BCE announced yesterday that it is acquiring the U.S. based fibre internet provider Ziply Fiber for C$5.0 billion in cash with the additional assumption of C$2.0 billion in outstanding debt upon the close of the transaction. Ziply is a fibre and DSL provider in Idaho, Montana, Oregon and Washington and the acquisition includes 1.3 million fibre locations. BCE will, in part, finance the transaction from the net proceeds of the sale of its ownership stake in Maple Leaf Sports & Entertainment.
For me, it begs the question — could an inhospitable regulatory environment in Canada have forced BCE to look for more profitable growth opportunities outside our borders? It goes without saying that capital does not know borders. Investors, and there are many of them, expect BCE to deploy capital in the most profitable areas. It is highly likely that BCE views the much freer regulatory environment and favourable macroeconomic opportunity in the United States to be more accommodating to capital and the Pacific Northwest, in particular, to be more capable of sustaining profitable growth.
In the blog last week I wrote about how the Canadian Radio-television and Telecommunications Commission (CRTC) indicated that in establishing rates for wholesale access to BCE's and others' fibre assets, it believes that it had reflected those carriers' actual costs and that the rates will allow companies to continue investing in high-quality networks. In other words, the CRTC views the rates mandated by the regulatory framework will continue to support a return sufficient to make it worthwhile for companies like BCE to invest in expanding their fibre networks.
Today's announcement doesn't appear to support the Commission's thesis. With the Ziply purchase, BCE is not only adding customers upon closing but it seems to see a path to converting existing DSL providers to fibre and expanding the footprint overall. That, and an attractive EBITDA profile and few natural competitors on the horizon make this an enticing acquisition. It will also see a more conducive competitive and regulatory environment in the United States to that which exists in Canada.

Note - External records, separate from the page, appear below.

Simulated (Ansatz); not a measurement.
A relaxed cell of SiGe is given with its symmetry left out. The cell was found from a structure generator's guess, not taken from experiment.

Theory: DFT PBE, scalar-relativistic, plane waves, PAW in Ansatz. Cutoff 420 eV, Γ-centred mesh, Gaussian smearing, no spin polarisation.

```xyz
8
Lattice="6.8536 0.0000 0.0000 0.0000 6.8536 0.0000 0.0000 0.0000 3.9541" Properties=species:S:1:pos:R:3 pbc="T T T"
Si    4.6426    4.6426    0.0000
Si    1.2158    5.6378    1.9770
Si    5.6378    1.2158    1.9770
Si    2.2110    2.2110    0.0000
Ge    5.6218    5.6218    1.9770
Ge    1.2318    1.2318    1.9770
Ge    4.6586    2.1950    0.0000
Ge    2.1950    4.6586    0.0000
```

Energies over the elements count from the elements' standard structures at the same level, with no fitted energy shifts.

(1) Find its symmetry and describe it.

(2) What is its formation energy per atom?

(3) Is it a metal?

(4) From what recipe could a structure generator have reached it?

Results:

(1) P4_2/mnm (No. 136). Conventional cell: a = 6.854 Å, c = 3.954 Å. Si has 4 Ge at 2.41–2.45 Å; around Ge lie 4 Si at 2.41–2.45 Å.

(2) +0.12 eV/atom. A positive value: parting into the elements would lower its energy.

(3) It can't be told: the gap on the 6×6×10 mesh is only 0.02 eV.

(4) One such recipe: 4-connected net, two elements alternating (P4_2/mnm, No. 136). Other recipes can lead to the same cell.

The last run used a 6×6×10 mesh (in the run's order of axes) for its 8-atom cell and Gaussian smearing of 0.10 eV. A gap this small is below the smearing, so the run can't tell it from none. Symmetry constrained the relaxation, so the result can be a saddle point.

BCE's announcement in many respects should not come as a surprise. Most notably, Cogeco Communications has been investing in the United States for years and in its latest results reported nearly 650,000 Internet customers in the United States, almost 42% of its total North American Internet customer base. Telus has also invested in Telus Digital and Telus Health which both have an international presence.
Today's announcement doesn't mean that BCE is in any way abandoning its over century-long presence in Canada, but it does show that BCE and it management are focused on growth opportunities. Canada is a highly fibred country with at least 83% of homes and businesses nationally having Internet available to them at 1 Gbps or greater. Bell Canada has been remarkably successful in its fibre build which has been an ongoing capital project for multiple years. Accordingly, it should come as no surprise that BCE is looking for other markets to take its capital and expertise. It indicates a growth centric strategic investment thesis in a market with very attractive growth characteristics. The growth value over time of not only the immediate inclusion of revenue, but also the potential for further penetrating the market are inescapable when you consider a comparatively sanguine regulatory and investment environment.
Largely, analysts seem to accept the strategic rationale, but nevertheless they are surprised by the timing as they had been expecting more emphasis on de-levering debt and possibly further divestitures. While that may be the case, it appears this opportunity was well worth the effort as the medium and long term prospects of this investment are similar to an annuity with material growth prospects. This investment will contribute to supporting the dividend over time and exhibits a growth mindset in a core competency of Bell in a jurisdiction where growth opportunities continue to exist.
Overall, this acquisition appears to follow on Bell's fibre first philosophy and should lead to free cash flow growth over the long term. Strategically, it is laying another asset in the foundation for future growth.